We show how business ownership generates jobs and wage growth, builds wealth, retains capital in communities, and creates opportunities that break the cycle of poverty.

Read the full letter below.

Dear Chair Ernst, Ranking Member Markey, and members of the Committee:

The Center for Entrepreneurial Opportunity is a national partnership between Third Way, a leading think tank committed to modern policy solutions, and the National Urban League, a historic advocacy organization focused on economic empowerment for underserved communities. Together, we are working to cultivate an economy where disadvantaged communities are full participants and beneficiaries, able to build generational wealth and financial stability through business ownership. We commend the Committee for examining this critical issue and stand ready to support federal policies that unlock entrepreneurial opportunity across America.

Business ownership remains one of the most powerful wealth-building tools available to American families. In this statement, we will demonstrate how entrepreneurship creates pathways out of poverty through four key mechanisms: first, by generating jobs and wage growth that raise living standards; second, by building individual wealth; third, by retaining capital in communities rather than losing it to corporate consolidation; and fourth, by creating opportunities that break the cycle where existing wealth is a prerequisite for success.

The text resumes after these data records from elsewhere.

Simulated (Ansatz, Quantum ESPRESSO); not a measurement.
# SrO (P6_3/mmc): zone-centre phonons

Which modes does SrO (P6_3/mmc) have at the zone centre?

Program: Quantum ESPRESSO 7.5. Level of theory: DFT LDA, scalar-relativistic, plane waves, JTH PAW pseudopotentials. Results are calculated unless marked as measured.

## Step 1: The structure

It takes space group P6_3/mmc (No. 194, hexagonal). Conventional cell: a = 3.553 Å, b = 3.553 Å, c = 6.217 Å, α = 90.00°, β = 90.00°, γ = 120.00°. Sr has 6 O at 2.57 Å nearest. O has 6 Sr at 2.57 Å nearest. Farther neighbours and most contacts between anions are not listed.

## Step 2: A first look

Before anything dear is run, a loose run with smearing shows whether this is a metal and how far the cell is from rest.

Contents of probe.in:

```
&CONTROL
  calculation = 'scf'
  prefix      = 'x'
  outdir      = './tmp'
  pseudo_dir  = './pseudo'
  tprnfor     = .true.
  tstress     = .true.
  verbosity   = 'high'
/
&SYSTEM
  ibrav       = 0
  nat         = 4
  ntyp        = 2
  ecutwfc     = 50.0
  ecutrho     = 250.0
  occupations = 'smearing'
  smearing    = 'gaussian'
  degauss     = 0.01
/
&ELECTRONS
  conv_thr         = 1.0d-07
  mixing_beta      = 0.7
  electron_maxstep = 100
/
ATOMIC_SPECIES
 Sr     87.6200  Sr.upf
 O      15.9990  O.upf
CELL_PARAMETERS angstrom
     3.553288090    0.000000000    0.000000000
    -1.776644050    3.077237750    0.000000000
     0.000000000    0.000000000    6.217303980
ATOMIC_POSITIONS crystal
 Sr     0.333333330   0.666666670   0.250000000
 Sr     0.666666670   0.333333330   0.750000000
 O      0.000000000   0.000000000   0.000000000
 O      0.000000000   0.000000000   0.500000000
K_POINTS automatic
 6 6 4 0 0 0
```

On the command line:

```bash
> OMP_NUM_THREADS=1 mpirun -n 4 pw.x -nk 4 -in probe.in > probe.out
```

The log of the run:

I. Entrepreneurship as a Catalyst for Job Creation and Wage Growth

New businesses serve as the primary engine of American job growth. Companies less than one year old have created an average of 1.5 million jobs annually over the past three decades, accounting for roughly 20% of gross job creation nationwide.1 Yet their impact extends far beyond these numbers: high-growth firms generate 50% of all new jobs in the economy.2 This entrepreneurial activity proves especially vital for disadvantaged communities, where self-employed individuals often earn as much as or more than traditional employees.3 These business owners also provide critical local employment in neighborhoods underserved by larger employers.

The broader economic benefits are equally significant. When entrepreneurial dynamism declines, wage growth stagnates. Conversely, robust business formation creates a natural “churn” that enables job-to-job mobility—a key mechanism through which workers secure higher paychecks over time.4 Simply put, an economy that supports new business creation is one that delivers both jobs and rising wages for working families.

II. Bridging the Wealth Gap through Individual Ownership

Business ownership represents one of the most direct pathways to building substantial personal wealth in America. Self-employed households have a median net worth of $380,000—more than four times the $90,000 median for families headed by traditional wage earners.5 This wealth-building power proves especially transformative for communities facing historic economic disadvantages. Black entrepreneurs possess 12 times the net worth of their peers who work for employers, making business ownership a critical tool for closing persistent racial wealth gaps.6

For many entrepreneurs, their business represents not just a source of current income but their primary retirement asset. A substantial proportion of business owners plan to fund 60-to-100% of their retirement through the eventual sale of their company.7 This exit strategy transforms years of sweat equity into liquid wealth that can support owners and their families for decades. Exit plans like sales to competitors or private equity and transfers to family members or employee stock ownership plans can generate windfalls ranging from hundreds of thousands to millions of dollars, providing retirement security that would be difficult to achieve by saving wage income alone. With proper guidance and planning, business equity can serve as a forced savings vehicle, with owners building tangible assets that appreciate over time and can be transferred to future generations.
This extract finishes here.